IPIC Leading €3M EIC Grant for Advancements in Quantum Technologies

IPIC, the Research Ireland Centre for Photonics, based at Tyndall National Institute (a research flagship of University College Cork) is pleased to announce that a pan-European consortium, led by Dr Gediminas Juska, has been awarded a European Innovation Council (EIC) grant through its Pathfinder Open instrument. The grant, worth €3M, is titled QCEED “Quantum Dot Coupling Engineering (and dynamic spin decoupling/deep nuclei cooling); 2-Dimensional Cluster State Generation for Quantum Information Processing” and was developed from an initial concept by Drs Emanuele Pelucchi and Gediminas Juska of the Epitaxy and Physics of Nanostructures Group at Tyndall. 
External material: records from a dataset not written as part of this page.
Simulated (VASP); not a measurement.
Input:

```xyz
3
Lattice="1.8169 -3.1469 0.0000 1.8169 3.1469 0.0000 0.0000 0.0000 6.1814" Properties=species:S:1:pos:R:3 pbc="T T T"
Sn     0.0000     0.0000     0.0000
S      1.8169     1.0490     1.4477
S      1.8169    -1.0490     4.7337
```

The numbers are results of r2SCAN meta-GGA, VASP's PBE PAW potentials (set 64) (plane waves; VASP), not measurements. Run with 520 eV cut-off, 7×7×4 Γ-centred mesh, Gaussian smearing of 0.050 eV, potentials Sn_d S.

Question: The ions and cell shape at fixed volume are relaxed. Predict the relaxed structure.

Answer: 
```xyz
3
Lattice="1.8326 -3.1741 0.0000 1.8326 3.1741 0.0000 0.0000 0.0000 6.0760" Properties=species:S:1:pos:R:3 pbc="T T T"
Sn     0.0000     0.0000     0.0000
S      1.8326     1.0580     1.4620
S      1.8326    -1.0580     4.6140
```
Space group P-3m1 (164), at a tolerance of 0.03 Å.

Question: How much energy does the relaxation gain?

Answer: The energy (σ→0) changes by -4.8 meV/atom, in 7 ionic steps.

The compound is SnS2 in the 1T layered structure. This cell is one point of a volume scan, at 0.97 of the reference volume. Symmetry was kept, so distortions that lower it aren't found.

QCEED brings together some of the world’s leading researchers in semiconductor nanotechnology design and fabrication, applied to quantum photonics, in a risky and highly interdisciplinary research project. The overarching objective of QCEED is to find solutions to current bottlenecks to quantum computation with integrated photonics. If successful, large scale, on chip, quantum photonic computation will be significantly closer.  “Scalable” photonic universal quantum computation exploits the measurement-based quantum computing paradigm relying on multi-dimensional photonic cluster states. However, the technological capability to generate on-demand, large-scale 2-dimensional cluster states has not yet been proven. QCEED will demonstrate the (large-scale, i.e., many photons) emission of 2-dimensional cluster states of light thanks to the development of new engineered paired semiconductor quantum dot (QD) systems, and the exploitation of advanced deep nuclei cooling and/or dynamic spin decoupling to improve system coherence time.  QCEED will also tackle the essential requirement for scalable quantum computation -that is to efficiently funnel the generated photons into specific photonic modes. 

Dr Emanuele Pelucchi, Dr Gediminas Juska and Martin O’Connell

The QCEED coordinator Dr Juska says, “I am very excited about the prospect of coordinating this innovative project with the other partners as we strive to open new horizons in photonic quantum information processing”. 

Welcoming the news, Martin O’Connell, EU Programmes Manager at IPIC commented, “I would like to congratulate Drs Pelucchi and Juska on their success in this most competitive instrument of Horizon Europe.  In 2024 only 45 high risk/high gain projects out of 1119 submissions were selected for funding so the award of QCEED is testament to the extremely high quality of both the concept and submission by the Tyndall-led consortium and am looking forward to hearing of the future solutions”

The QCEED project runs from Feb 2025 to Jan 2029 with other partners comprising of Masaryk Uni (Cz), CNR (It), Warsaw Polytechnic (PL), CEA (Fr), iii-V Labs (Fr) and Day One (It). 

QCEED is a project funded by Horizon Europe the European Union Framework Programme for Research and Innovation under grant agreement no. 101185617.